Kiamitia County, also known as Kiamichi County, was a political subdivision of the Choctaw Nation, Indian Territory. The county formed part of the nation's Pushmataha District, or Third District, one of three administrative super-regions.

Kiamitia County was formed in 1850 by the General Council of the Choctaw Nation. It was one of 19 counties established. The county took its name from the Kiamichi River. Historians debate the origin and correct spelling of this word, but most have concluded that it was derived from the French word kamichi, meaning "horned-screamer," a species of water bird. They say it was named by French explorers during the 1700s.[1]

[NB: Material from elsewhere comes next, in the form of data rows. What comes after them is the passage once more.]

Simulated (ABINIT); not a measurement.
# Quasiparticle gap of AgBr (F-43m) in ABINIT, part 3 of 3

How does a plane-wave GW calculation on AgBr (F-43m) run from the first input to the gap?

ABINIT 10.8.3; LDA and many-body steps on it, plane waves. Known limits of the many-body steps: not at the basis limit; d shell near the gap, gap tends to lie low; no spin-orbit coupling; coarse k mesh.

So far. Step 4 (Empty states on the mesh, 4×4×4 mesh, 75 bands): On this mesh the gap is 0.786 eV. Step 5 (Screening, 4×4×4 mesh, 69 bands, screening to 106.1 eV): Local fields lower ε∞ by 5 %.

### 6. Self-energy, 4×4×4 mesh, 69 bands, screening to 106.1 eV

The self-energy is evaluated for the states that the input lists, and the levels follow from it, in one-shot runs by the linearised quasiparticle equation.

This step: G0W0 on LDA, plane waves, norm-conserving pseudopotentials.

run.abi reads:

The county seat of Kiamitia County was Goodland. The original Choctaw settlement of Goodland was four miles north of present-day Hugo, Oklahoma. A United States Post Office operated at Goodland, Indian Territory from August 21, 1871, to February 28, 1902. The community centered at the county seat no longer exists. Modern Goodland is located three miles south of Hugo. A post office called "Goodland, Oklahoma," located in the building of the Goodland Indian Orphanage, operated there from April 5, 1915, to July 31, 1944.[2]



The spelling and rendering of the county's official name appears to have been Kiamitia, reflecting the fact that the name of the Kiamichi River—for which it was named—was not standardized as such until the 20th century. The Choctaw Nation labeled the county as "Kiamitia," as did Angie Debo, the Nation's preeminent historian. She used the term Kiamitia County in her epic history, The Rise and Fall of the Choctaw Republic (1934). Edwin C. McReynolds, in his landmark Historical Atlas of Oklahoma (1965), renders the spelling of the county as "Kiamichi".



Kiamitia County's boundaries were designated according to easily recognizable natural landmarks, as was done for all the Choctaw counties. Much of its northern boundary, south of Antlers, was formed by Beaver Creek. Much of its western boundary was Muddy Boggy Creek. Its eastern boundary, in part, was formed by the Kiamichi River, and its southern boundary was the Red River of the South.[3]



As Oklahoma's admission to statehood approached, its representatives participating in the Oklahoma Constitutional Convention and laying out the future state's counties, realized that Kiamitia County could not exist as an economically viable political subdivision. By the time of Oklahoma's statehood in 1907, its county seat existed as the site to hold county court, as well as for educational and religious purposes, but it had not developed as a population center. Hugo, although by then the area's largest town, was until statehood cut off from some of its natural economic hinterland. This area fell within neighboring Red River and Towson counties of the Choctaw Nation.

Framers of the proposed State of Sequoyah, who met in 1905 to propose statehood for the Indian Territory, also recognized the difficulties with some of the Choctaw counties. As proposed by the Sequoyah Constitutional Convention, the State of Seqyoyan would abolish the Choctaw county boundaries and establish new ones. In this case, Kiamitia County was generally retained as a jurisdiction, but was to be expanded to the east and west; it was renamed as Hitchcock County, and the proposed county seat was the population center - Hugo.

Oklahoma's framers largely adopted the proposed boundaries for Hitchcock County but called it Choctaw County, Oklahoma, and designated Hugo as its county seat.

Like all Choctaw counties, Kiamitia County served as an election district for members of the National Council, and as a unit of local administration. Constitutional officers, all of whom served for two-year terms and were elected by the voters, included the county judge, sheriff, and a ranger. The judge's duties included oversight of overall county administration. The sheriff collected taxes, monitored unlawful intrusion by intruders (usually white Americans from the United States), and conducted the census. The county ranger advertised and sold livestock that was collected after straying from its owner's territory.[4]


  1. ^ "Organization of Counties in the Choctaw and Chickasaw Nations," Chronicles of Oklahoma, Vol. 8, No. 3, September 1930, pp. 317-318, 323.
  2. ^ George H. Shirk, Oklahoma Place Names, p. 90.
  3. ^ Edwin C. McReynolds (1965), Historical Atlas of Oklahoma, plate 38.
  4. ^ Angie Debo, Rise and Fall of the Choctaw Republic, p. 152.